The combat system for WFRP Fourth Edition has its roots in earlier editions of the game, but we’ve made significant changes. The design goals were to speed up fights and eliminate boring stalemates arising from repeated attack roll failure.

When you get into a confrontation, everyone acts in Initiative order. We’ve added in a few alternative options here for you to tailor the game to your play style. You can keep things simple and just use the Characteristic, or introduce some randomness and deploy the GM catchphrase ‘Roll for initiative’, plus several other permutations.

Every combat round you get to move and do something. The ‘something’ might be using a skill, making an attack, casting a spell, and so on. An attack isn’t meant to only represent one swing of a sword arm. It’s movement, positioning, timing, dodges, feints and parries - all the things that happen in exciting fantasy combat.
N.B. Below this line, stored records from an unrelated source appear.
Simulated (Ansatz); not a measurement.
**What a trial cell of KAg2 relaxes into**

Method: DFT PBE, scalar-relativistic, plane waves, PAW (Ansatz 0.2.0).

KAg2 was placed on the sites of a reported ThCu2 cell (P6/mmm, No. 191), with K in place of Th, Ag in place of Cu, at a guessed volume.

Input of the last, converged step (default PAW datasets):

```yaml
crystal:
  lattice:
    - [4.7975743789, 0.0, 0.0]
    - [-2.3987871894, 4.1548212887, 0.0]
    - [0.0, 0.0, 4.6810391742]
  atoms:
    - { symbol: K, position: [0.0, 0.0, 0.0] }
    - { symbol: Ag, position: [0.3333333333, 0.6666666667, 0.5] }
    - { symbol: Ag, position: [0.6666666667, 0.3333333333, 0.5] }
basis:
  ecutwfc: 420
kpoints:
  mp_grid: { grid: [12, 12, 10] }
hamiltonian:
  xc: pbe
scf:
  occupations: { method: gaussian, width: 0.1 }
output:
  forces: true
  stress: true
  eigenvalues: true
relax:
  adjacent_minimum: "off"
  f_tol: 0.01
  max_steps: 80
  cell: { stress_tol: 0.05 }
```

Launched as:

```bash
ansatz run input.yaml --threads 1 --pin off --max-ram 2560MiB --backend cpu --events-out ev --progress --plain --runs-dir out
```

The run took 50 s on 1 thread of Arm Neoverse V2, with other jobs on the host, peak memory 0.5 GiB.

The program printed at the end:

D100 systems can suffer from so-called ‘whiff factor’ – endless inaction due to everyone failing rolls time and time again. This was something we wanted to eliminate as much as possible. One of the new mechanics we introduced to help with this in combat is called Advantage. You can gain Advantage from sources including Surprise, Charging and winning an Attack Test. Each point of Advantage gives you +10 to your Attack Tests, and represents you pressing your foe back, gaining control of the space, gaining confidence, leaping onto the table, kicking sand in their face, or whatever you feel is appropriate to the battle at hand.

When you attack your foe, you both make a Weapon Skill Test and compare your success levels. If the attacker wins they will have the chance to do damage and gain a point of Advantage. If the defender wins, they don’t inflict damage but do gain the Advantage as they dodge or parry and take the upper hand. There is always an outcome from a combat round – the least that can happen is someone gains Advantage.

You can win multiple points of Advantage, and you keep them until you lose an Attack Test, take a wound or the combat ends. So, if you keep rolling well, you’ll get in your stride and do better and better. But if you lose a Test you’ll lose all your Advantage. It’s a huge amount of fun, especially if you have the Talents or Spells that let you steal Advantage! You get a real sense of turning the tide of battle, or of getting unstoppable momentum and cleaving through your foes.

There are loads of possibilities and outcomes that these rules bring to the table: a combatant can whale on a bunch of lesser foes first, build up a pool of Advantage and then unleash that on the big baddie. Combining the various Skills and Talents that allow characters to work together to make the most of Advantage adds a tactical edge to this exciting way of determining the outcome of a fight.

But it’s certainly not all one-way traffic! Adversaries have special abilities that are powered by Advantage, so can become progressively more powerful. And there’s loads of fun times for the GM in deciding when to use monster abilities, or simply keep a bonus to hit.

And if your foes are building their Advantage up to truly scary levels, Characters can use a point of Resilience (more on this in a later preview) to remove it.

Critical hits are a staple of WFRP, and in Fourth Edition occur on especially successful blows, as indicated by the roll of a double. In addition to extra damage and special wounds, critical hits can inflict a variety of Conditions that change the way combat works for those who receive them.

That’s the core of the new combat system. Of course, there’s much more to it - Strength and Toughness work in ways familiar to players of First and Second Edition, as does armour. Hits are locational. There are fumbles, and ranged combat throws in some interesting and original quirks.